Wednesday, May 18, 2011

2011 Student Survey: USF, UT and HCC Ybor, Part II: USF

This was the MFA show at USF's Contemporary Art Museum. The show was unusually strong conceptually compared to the others. Since the artists were writing theses about the work, this is not surprising.

Francis Marquez, "Chonga suit, Salsa suit, Fran suit" 

There was a fourth suit, not shown in this picture, titled "Nude suit", which, curiously, did not include a mask, like the ones pictured here. These suits by Francis Marquez are humorous but at the same time they seriously deal with issues of identity, masks, make-up/hair/etc., and clothes as a kind of secondary skin.

 Ms. Marquez also had an accompanying video to go with the suits, showing herself wearing them and giving them life, dancing to music. The whole installation and video had a very light, airy feel at one level, while addressing more serious questions simultaneously at other levels.

Zak Hemsteger, "The Pitfalls of Incessant Mastication"

 Zak Hemsteger's "Pitfalls of Incessant Mastication", all handmade earthenware, glaze, paint and wood installation consisted of many ceramic statues on a lengthy wooden table.

Close-up view of part of installation.
On the right is a close-up view of a small part of the table. Note that some of the sculptures are surreal (like the homunculus in a wheeled bird skull), but many allude to farming and the industrial age as well. Silos, canals, small bridges, a man atop a wishing well, and much more. The title suggests too much analysis or thinking can lead to the work and/or what is shown in it.

Rob Fladry, "Take the gun, leave the Canolli, a Cat's a Better Mother Than You"

Rob Fladry's video work shows a single frame from Gone With the Wind juxtaposed to one from The Godfather continually changing. Two films about vanquished cultures and families of survivors. The effect of the dual video is to construct a third, purely visual narrative in the viewer's mind, one that does not exist in either of the donor movies.

View of Museum gallery.

Jordi Williams, "Universal Alignment"

Jordi Williams' "Universal Alignment" consists of a large tricolor sugar substitute  mandala [Link] in a slight spiral pattern. Suspended via monofilament fishing line from the ceiling are several fishing pyramid type sinkers, painted white, ever-so-lightly touching the sand. The artist says the sinkers " the intersection of every Ley line in the Western hemisphere". Ley lines are explained here: [Link]. I'm not entirely convinced, but it is a stand-out installation.

Ryan Foster,"Books", 2010-2011

Detail from "Frustrated Creation"
Ryan Foster had a series of hyperreal oil paintings based on various contemporary themes of the post-industrial age, like Books, Behind That Big Red Curtain, Religionists Hate the Future, and several others. These works had a great conceptual and stylistic coherence in a very individuated manner.
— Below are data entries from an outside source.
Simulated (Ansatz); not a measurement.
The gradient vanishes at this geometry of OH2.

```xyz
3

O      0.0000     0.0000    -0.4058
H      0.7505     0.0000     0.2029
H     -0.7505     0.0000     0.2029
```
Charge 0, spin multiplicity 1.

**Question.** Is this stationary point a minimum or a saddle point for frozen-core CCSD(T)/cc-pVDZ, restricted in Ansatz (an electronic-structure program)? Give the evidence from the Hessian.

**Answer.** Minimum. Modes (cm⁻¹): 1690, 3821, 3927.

Bruce Monroe, "501, 310, 077, 972, MMWR, 2011"

Rob Monroe's"501, 310, 077, 972 MMWR, 2011" is a sculptured in the form  of a male human figure from hand-cut fiberglass and covered in polyurethane. It looks like it is covered in armor, and in a somewhat alert, defensive pose. The lighting is critical to this piece, in that its shadow is significant to the work.

Ellen Mueller, "Waiting Room".

On the left is Ellen Mueller's "Waiting Room", an installation looking like every generic waiting room that ever existed, complete with a plant (fake-looking, but I didn't check), magazines, inoccuous painting on the wall, and the TV, which showed videos made by Ms. Mueller whose scripts come from survival manuals. The woman doing the narrating and demos is reminiscent of a stewardess, and incredibly funny in a very understated/straight way. Ellen also had a series of readings from her "Book of Enid", which was a story and drawings of a woman who tries to go back into the past and prevent a disaster from happening. There were cards from the Book of Enid by the magazines. The artist also recruited people to populate her installation, which when I came in, thought was a real waiting room!

Congratulations to all the artists in the show, and those reviewed here.